Here is the algorithm to find (s1,s2,s3) and surface area of a rectangular prism given its volume n:

1. Given n, find the cube root.
2. Set an initial value integer s1 at the ceiling of that cube root.
3. Test to see if s1 is a divisor of n, and if not, reduce s1 by 1.
4. If a divisor s1 is found, set an initial s2 to be the ceiling of the square root of (n/s1).
5. Then test to see if s2 is a divisor of n/s1, and if not, reduce s2 by 1.
6. When a divisor s2 is found, s3 then is set to n/(s1*s2).
7. The current surface area is calculated by 2*(s1*s2 + s1*s3 + s2*s3).
8. The current SA is compared against the current minimum. If its the first surface area calculated, it is stored as minSA. After the first, we test to see if the current SA is smaller than minSA, and if so, store it in minSA.

This algorithm enumerates some of the triples (s1,s2,s3) but needs only to test the divisors under the cube root. (Since not all three divisors can be above the cube root). In a similar fashion, s2 needs only to test divisors of n/s1 under the square root of n/s1, since not both divisors can be above the square root)
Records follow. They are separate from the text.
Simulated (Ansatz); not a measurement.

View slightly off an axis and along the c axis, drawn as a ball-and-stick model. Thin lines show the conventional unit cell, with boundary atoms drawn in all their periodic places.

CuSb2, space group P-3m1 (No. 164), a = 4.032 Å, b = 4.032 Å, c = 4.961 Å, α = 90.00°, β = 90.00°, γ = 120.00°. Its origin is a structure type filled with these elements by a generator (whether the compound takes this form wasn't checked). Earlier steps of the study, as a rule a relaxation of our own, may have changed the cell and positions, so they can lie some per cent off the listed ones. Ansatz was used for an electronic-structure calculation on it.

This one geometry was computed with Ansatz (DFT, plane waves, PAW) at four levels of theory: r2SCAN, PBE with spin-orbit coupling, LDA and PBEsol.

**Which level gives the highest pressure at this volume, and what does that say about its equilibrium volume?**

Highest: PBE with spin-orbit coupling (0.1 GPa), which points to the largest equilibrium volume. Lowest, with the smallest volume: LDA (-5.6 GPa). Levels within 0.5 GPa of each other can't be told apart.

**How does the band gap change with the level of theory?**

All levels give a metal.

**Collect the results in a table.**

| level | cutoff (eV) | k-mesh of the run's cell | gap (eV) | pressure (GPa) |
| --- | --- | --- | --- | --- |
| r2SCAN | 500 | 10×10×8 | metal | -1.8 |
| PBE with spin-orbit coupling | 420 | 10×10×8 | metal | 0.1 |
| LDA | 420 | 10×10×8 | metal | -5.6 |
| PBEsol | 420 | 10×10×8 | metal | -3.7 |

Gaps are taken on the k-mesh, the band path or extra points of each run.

A note on step 3: if the cube root is a divisor then n is a cube and we can stop there with minimal surface area 6*s1^2 from the box (s1,s1,s1).

Python:

import math
def minSArectprism(n):
    s1_0 = int(math.ceil(n ** (1 / 3.0))) 
    minSA=-1
    s1 = s1_0
    while s1>=1:
        while n % s1 > 0:  
            s1 = s1 - 1
        s1quot = int(n/s1) 
        s2_0 = int(math.ceil(math.sqrt(n/s1)))
        s2 = s2_0
        while s2>=1:
            while s1quot % s2 > 0:
                s2 = s2 - 1
            s3 = int(n / (s1 * s2))  
            SA = 2*(s1*s2 + s1*s3 + s2*s3)  
            if minSA==-1:
                minSA=SA
            else:
                if SA<minSA:
                    minSA=SA
            s2 = s2 - 1
        s1 = s1 - 1    
    return minSA

The problem would of course be related to factoring complexity if prime decompositions were not given. Given the factors, and taking logs of all the prime factors, this problem appears to be about the same as minimizing the deviation-from-mean of $k$ partition sums (exercise, maybe either analytically or experimentally, find how closely this intuitive approximation of the problem holds).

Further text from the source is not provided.